IMF Approves Further Disbursement for Mauritania, Highlights Economic Resilience and Reform Efforts
Graciela Maria Reporter
| 2024-12-19 11:46:58
Washington, DC: The International Monetary Fund (IMF) Executive Board concluded its 2024 Article IV consultation with Mauritania and approved the Third Reviews under the Extended Credit Facility (ECF) and Extended Fund Facility (EFF) arrangements, as well as the Second Review under the Resilience and Sustainability Facility (RSF).
The successful reviews will result in an immediate disbursement of SDR 36.16 million (approximately US$ 47.1 million) to Mauritania.
Key Findings and Recommendations:
Economic Resilience: The IMF noted Mauritania's economic resilience, driven by ongoing government reforms. While economic growth is projected to slow in the short term due to a contraction in extractive activities, a favorable medium-term outlook is anticipated.
Fiscal Policy: The IMF emphasized the importance of maintaining prudent rule-based fiscal policy, supported by revenue mobilization efforts, particularly through streamlining tax exemptions. This approach will help create fiscal space for infrastructure and social spending while preserving debt sustainability.

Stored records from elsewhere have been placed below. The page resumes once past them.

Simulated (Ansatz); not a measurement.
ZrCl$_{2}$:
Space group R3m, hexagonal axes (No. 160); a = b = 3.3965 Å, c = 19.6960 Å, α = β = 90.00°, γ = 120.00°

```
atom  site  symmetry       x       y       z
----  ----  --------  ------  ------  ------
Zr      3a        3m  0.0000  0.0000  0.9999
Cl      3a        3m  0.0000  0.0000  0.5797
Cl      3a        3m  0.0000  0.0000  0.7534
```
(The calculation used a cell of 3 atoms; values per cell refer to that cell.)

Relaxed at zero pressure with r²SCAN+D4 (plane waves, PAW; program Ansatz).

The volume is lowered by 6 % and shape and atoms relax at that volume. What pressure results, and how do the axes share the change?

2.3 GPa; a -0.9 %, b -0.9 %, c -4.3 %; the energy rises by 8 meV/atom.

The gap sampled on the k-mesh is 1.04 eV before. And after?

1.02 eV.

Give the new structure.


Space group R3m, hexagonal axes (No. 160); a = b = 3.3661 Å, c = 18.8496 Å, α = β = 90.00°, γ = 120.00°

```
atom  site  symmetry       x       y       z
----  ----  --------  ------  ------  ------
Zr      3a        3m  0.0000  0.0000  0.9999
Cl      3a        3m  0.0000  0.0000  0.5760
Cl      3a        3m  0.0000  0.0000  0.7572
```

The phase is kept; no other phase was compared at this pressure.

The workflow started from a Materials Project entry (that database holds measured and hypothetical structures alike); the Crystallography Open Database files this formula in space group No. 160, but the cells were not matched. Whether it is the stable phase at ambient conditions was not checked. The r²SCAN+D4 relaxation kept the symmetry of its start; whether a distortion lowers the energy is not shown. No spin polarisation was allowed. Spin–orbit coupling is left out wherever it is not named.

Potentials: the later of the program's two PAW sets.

Financial Sector: The IMF highlighted the need for continued reforms in the financial sector, including enhancing banking supervision, enforcing prudential norms, and broadening access to finance.
Structural Reforms: The IMF stressed the critical role of structural reforms, such as improving governance, the business environment, and the regulatory landscape, in diversifying the economy and achieving inclusive growth.
Climate Change: The IMF emphasized the importance of implementing climate change adaptation and mitigation measures, supported by the RSF, to address Mauritania's medium- and long-term challenges.
Executive Board Assessment:
The IMF Executive Board commended Mauritania's strong program performance and its commitment to sound macroeconomic policies. However, the Board also highlighted the significant downside risks, including regional instability and climate shocks.
The Board encouraged Mauritania to maintain fiscal discipline, strengthen the monetary policy framework, and accelerate structural reforms to support higher, more inclusive, and diversified growth.
By implementing these recommendations, Mauritania can further enhance its economic resilience, improve social welfare, and address the challenges posed by climate change.